Going, going, gone
ANAHEIM, Calif. — David Ortiz believes his power swing is all the way back, and now Boston’s beloved slugger has a trophy to prove it.
The Red Sox slugger won his first Home Run Derby title Monday night, hitting 11 homers in the final round to beat Florida’s Hanley Ramirez at Angel Stadium.
With plenty of spark in the powerful swing that once made him one of the majors’ most feared hitters, Big Papi put a relentless series of drives into the elevated stands above the right-field wall. Ortiz hit 21 homers in the first two rounds of his fourth derby before holding off Ramirez to emerge from a field missing most of baseball’s top power hitters.
Ortiz triumphantly held up the trophy featuring two crossed bats. He dedicated his performance to former major league pitcher Jose Lima, a fellow Dominican Republic native who passed away in May after paramedics found him in cardiac arrest at his Southern California home.
“I wanted to come here and make sure the fans enjoy what we do,” Ortiz said.
Ramirez matched Ortiz’s 21 homers in the first two rounds, pulling most of his shots over the left-field wall. But Ortiz became just the second slugger to reach double digits in the final round, while Ramirez managed only five.
Milwaukee’s Corey Hart and Detroit slugger Miguel Cabrera were eliminated in the second round, with Hart failing to connect after hitting 13 in the opening round. Ortiz finished with 13 in the second round after getting off to a fast start.
With Yankees bench coach Tony Pena feeding fastballs straight into his wheelhouse, Ortiz coolly outslugged his younger competitors to win in his first derby appearance since 2006. He reached the semifinals that year and in 2005.
He hadn’t been back in the field since — and Ortiz’s entire career was on the skids after he struggled in 2009 and again in April. Boston’s longtime star is back on his game with 18 homers and 57 RBIs this season, earning his sixth All-Star berth.

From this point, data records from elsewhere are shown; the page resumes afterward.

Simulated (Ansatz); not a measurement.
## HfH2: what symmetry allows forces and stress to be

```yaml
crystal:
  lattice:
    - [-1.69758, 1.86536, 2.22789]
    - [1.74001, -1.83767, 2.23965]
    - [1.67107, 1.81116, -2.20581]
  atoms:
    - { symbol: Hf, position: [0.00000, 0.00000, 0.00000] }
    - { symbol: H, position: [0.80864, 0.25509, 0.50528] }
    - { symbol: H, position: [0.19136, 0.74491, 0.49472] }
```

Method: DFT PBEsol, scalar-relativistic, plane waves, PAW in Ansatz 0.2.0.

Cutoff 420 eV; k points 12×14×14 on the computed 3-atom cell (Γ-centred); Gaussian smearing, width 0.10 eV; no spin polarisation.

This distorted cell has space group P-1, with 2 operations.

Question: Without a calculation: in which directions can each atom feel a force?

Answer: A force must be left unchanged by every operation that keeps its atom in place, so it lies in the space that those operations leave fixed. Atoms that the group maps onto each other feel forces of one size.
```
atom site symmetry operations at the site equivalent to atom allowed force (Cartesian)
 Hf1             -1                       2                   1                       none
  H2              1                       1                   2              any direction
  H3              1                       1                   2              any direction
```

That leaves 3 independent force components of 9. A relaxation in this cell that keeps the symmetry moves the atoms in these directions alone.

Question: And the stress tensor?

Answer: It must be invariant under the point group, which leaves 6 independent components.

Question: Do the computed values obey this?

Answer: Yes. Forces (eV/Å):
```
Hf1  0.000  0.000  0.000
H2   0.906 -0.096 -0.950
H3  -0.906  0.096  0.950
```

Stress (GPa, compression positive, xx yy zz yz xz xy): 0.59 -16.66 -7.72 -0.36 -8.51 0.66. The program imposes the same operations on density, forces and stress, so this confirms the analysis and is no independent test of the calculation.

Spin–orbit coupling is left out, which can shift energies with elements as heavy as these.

“It’s good for him,” Ramirez said. “He’s been through a tough time. I know he’s going to come back in the second half.”
Ortiz said Ramirez, another Dominican slugger, is “like a son to me.”
The derby field wasn’t exactly a murderers’ row, featuring five first-time competitors and no returning champions.
Ryan Howard, Albert Pujols, Alex Rodriguez and defending champion Prince Fielder all sat out. So did major league homers leader Jose Bautista, NL co-leaders Adam Dunn and Joey Votto, and Texas’ Josh Hamilton, who hit 28 homers in a single round at Yankee Stadium two years ago.
Still, eight sluggers took aim at the artificial rock pile, moss and trees behind the center-field wall at Angel Stadium, the long-standing Orange County park that underwent a thorough renovation in recent years.
The Anaheim crowd booed Ortiz during pregame introductions, still remembering several years of postseason clashes between his Red Sox and the Los Angeles Angels. But Ortiz hadn’t homered at Angel Stadium since hitting a shot during the 2007 AL division series.
Ortiz hit eight homers in the opening round, which included plateside delivery of a towel and a refreshing drink from laughing Tampa Bay closer Rafael Soriano.
The outs counter on the outfield scoreboard stopped working during the second round — but Ortiz gave it a much-needed break. He barely missed a pitch while connecting on nine of his first 12 swings and hitting 13 overall.
The two finalists did nearly all their damage by pulling their shots to their respective favorite sides, and Ortiz took control of the last round with consecutive homers on his first four swings. Ramirez couldn’t catch up, hitting three straight before ending it by making outs on six of his last seven swings.
Hart highlighted the first round with six homers on his first eight swings. He had 11 on his first 15 whacks against Sandy Guerrero, the Nashville Sounds’ hitting coach.
Ramirez hit nine homers in the opening round, followed by Ortiz’s eight. Cabrera edged out Matt Holliday with seven homers in the opening round. Nick Swisher hit four, Toronto’s Vernon Wells had two and Arizona’s Chris Young managed only one.
The Yankees allowed Swisher to compete in his first derby, but wouldn’t allow second baseman Robinson Cano to take any cuts, saying they were worried about his injured back.